Struct
There are no classes in the language, so structs are the next best option. Structs can be defined using the struct keyword and a label, which will then be used as the "type".
struct Fraction {
int numerator
int denominator
}
Fraction myFrac = {.numerator: 10, .denominator: 31}Members of a struct can be accessed with <struct>.<member>, and you can loop over the members of a struct with a for loop:
for (mem, val) in myFrac {
print(mem, val)
}
// prints:
// numerator 10
// denominator 31If your struct is mutable, you can update any of its members:
mut Fraction myFrac = {.numerator: 1, .denominator: 10}
myFrac.numerator *= 2
myFrac == Fraction{.numerator: 2, .denominator: 10}Structs can also have "methods", which are the same as functions but with the first value being filled as the struct it is being used on. This means that structs cannot be modified themselves by methods, as the arguments to functions are immutable. Instead, each method must return the modified struct, which can then be reassigned to the original struct.
struct Fraction {
int numerator
int denominator
fn addToNum(int a) -> Self {
mut Self newFrac = self
newFrac.numerator = self.numerator + a
return newFrac
}
}
mut Fraction myFrac = {.numerator: 10, .denominator: 31}
myFrac = myFrac.addToNum(5) // have to reassign
myFrac == Fraction{.numerator: 15, .denominator: 31}You can use the Self type and the self keyword within method definitions to refer to the struct type and the struct itself, respectively.
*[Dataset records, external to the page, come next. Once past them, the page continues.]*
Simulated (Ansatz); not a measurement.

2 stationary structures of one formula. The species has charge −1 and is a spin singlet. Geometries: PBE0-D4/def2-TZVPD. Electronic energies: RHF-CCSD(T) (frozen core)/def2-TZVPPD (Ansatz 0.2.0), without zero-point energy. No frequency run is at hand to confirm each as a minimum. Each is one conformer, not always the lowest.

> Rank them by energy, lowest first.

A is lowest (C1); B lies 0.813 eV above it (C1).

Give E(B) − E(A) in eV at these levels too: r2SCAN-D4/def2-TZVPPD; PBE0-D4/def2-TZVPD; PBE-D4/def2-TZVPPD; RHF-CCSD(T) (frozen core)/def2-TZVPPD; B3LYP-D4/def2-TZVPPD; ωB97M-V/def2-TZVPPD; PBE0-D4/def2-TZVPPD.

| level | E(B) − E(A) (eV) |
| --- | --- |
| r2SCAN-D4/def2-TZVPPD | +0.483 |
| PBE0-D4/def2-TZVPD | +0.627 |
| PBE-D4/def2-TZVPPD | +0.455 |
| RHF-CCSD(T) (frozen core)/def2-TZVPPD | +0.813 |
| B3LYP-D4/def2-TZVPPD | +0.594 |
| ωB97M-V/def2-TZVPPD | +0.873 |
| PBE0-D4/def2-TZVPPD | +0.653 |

Realistically, methods are just a convenience feature, and generally it would be clearer to write them as functions, though there are certain cases where they may be useful, such as in pattern matching.
As functions are values, you can store functions in structs as a value:
struct Fraction {
int numerator
int denominator
(fn(Self, int) -> Self) multiply
}
fn multiply(Fraction a, int b) -> Fraction {
return Fraction{
.numerator: a.numerator * b,
.denominator: a.denominator,
.multiply: multiply,
}
}
mut Fraction myFrac = {
.numerator: 1,
.denominator: 5,
.multiply: multiply
}
myFrac = myFrac.multiply(myFrac, 2)
myFrac == Fraction{
.numerator: 2,
.denominator: 5,
.multiply: multiply
}As the function is being used as a value, it must be included in every initialisation of the struct. Function values cannot be used in pattern matching like methods are to test the value, and do not prefill the first value with the struct itself. However, you can use the Self type in function signatures to refer to the struct type.
Additionally, since these functions are used as values, you cannot declare them inline, and you must declare them during initialisation. This can have some benefits, such as including different implementations for different structs of the same type:
struct MyStruct {
int val
(fn(Self, int) -> int) function
}
fn add(MyStruct str, int num) -> int {
return str.val + num
}
fn multiply(MyStruct str, int num) -> int {
return str.val * num
}
MyStruct addingStruct = { .val: 1, .function: add }
MyStruct multiplyingStruct = { .val: 1, .function: multiply }Structs are similar to objects in object-oriented languages, but their behavior and representation in memory is that of a struct, since you cannot add more keys than are defined in the struct like you can with objects, and methods are actually functions with the first parameter (self) prefilled with the struct itself, and cannot mutate the struct directly.